Frank Corcoran, director and guest composer of this year's festival of contemporary music in Sligo, seeks to disturb musical horizons; the new becomes the old and the old becomes the new, a concept he has enshrined in a new word, "Seannua". This coinage (containing the Irish for old and new) he frequently brought to the attention of the audiences, but it was most vividly illustrated in the Vogler String Quartet's concert: after Webern's compact and painfully compressed Op.5, Ian Wilson's nightmarish Wander darkling (written this year), Stravinsky's stark Three Pieces and Wolfgang Rihm's Quartet No.1 (written in 1970 and struggling to combine profundity with comprehensibility), Haydn's Op.76 No.4 (Sunrise), unquestionably odd!

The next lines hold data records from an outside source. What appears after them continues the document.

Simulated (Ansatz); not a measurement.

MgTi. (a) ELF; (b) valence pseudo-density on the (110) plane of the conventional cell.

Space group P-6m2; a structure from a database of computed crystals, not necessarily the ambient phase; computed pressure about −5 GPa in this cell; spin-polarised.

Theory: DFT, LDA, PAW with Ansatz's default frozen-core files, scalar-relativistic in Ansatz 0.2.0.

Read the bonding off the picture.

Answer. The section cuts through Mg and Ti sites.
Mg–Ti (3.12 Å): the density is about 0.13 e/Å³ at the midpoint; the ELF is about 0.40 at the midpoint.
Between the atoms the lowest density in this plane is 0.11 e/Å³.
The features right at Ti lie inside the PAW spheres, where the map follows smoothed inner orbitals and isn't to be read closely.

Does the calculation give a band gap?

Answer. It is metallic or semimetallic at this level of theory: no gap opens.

Could this modishly modern work be the familiar and hallowed classic by the daddy of the string quartet? The selection of pieces certainly emphasised the importance of context.
A lunchtime recital with Judith Mok (soprano), Colm O'Donnell (seannos) and Gabriel Rosenstock (reader), illustrated variously the capabilities of the human voice. The most recent work, John Buckley's I am wind on sea (an early Irish text in his own translation) produced sounds of jarring primitivism that have been abandoned for the most part by western musicians; accompanied only by her own percussion (cymbals and wood blocks), Judith Mok could have been a visitor from Outer Mongolia.
In strong contrast was the gentle and tuneful mouth-music of Colm O'Donnell. Rosenstock read some of his own haiku with warm feeling and engaging clarity and also provided the texts (in Irish) for Corcoran's Cuig luric. In these, the soprano was accompanied by the Mostly Modern Piano Trio and the composer used the words as springboards for elaborate inventions.
Although Saturday night's concert contained Ligeti's Six Pieces for Wind Quartet, Benjamin Dwyer Crow's Vanity (a musical expression of understanding, if not of empathy, with Ted Hughes's malicious and malignant bird of prey, written for cello and tape) and Donncha Dennehy's Metropolis Mutabilis for tape solo (this was an apotheosis of traffic noises that might have been called "Dublin, the song of a great city"), it was Corcoran's night.
His Buile Shuibhne, a setting of Seamus Heaney's translation, in which the composer was the impassioned reciter, accompanied by principals of the NSO and conducted by David Brophy, had a Shakespearian intensity that was reminiscent of King Lear. The four winds and the four strings and the percussion, now together, now at cross purposes, played as if their lives depended on it. Equally committed was the RIAM Percussion Ensemble in Music From the Book of Kells and Goirt a' Bhroin/ Trauerfelder. Corcoran uses percussion in a subtle way, not relying too much on staccato rhythms; Goirt a' Bhroin was both tocsin and knell, dirge and curfew, making its point by reticence and not overstatement. Also in the concert was Corcoran's new Wind Quintet (his third), recently commissioned by the Arts Council and played by the Daedalus Quintet. Sweeney's Winderies is its subtitle; the composer writes: "It is in no sense programmatic. It is wind . . ." An uncomfortable work, raw like a wound that still oozes, this was its first performance anywhere. The other works, though performed abroad, have had to wait till now for a public performance in Ireland.
This festival, in the welcoming ambience of the Model Arts and Niland Gallery, makes some amends for the neglect. Yet another work, Lines and Figurations for bass-clarinet and marimba, was performed on Sunday, flanked by Concerto for Violin and Percussion by Lou Harrison and Concerto for Flute and Percussion by A. Joliver. Richard O'Donnell conducted the RIAM Ensemble and principals of the NSO in these piquant blends of the oriental and classical.
Last but not least in this exhilarating weekend was Mutiny of Angels for string quartet by Eunana McCreesh, winner of the New Music for Sligo/IMRO Composers' Competition. A short but compellingly dramatic musical narrative, it received a stunning performance by the Vogler Quartet.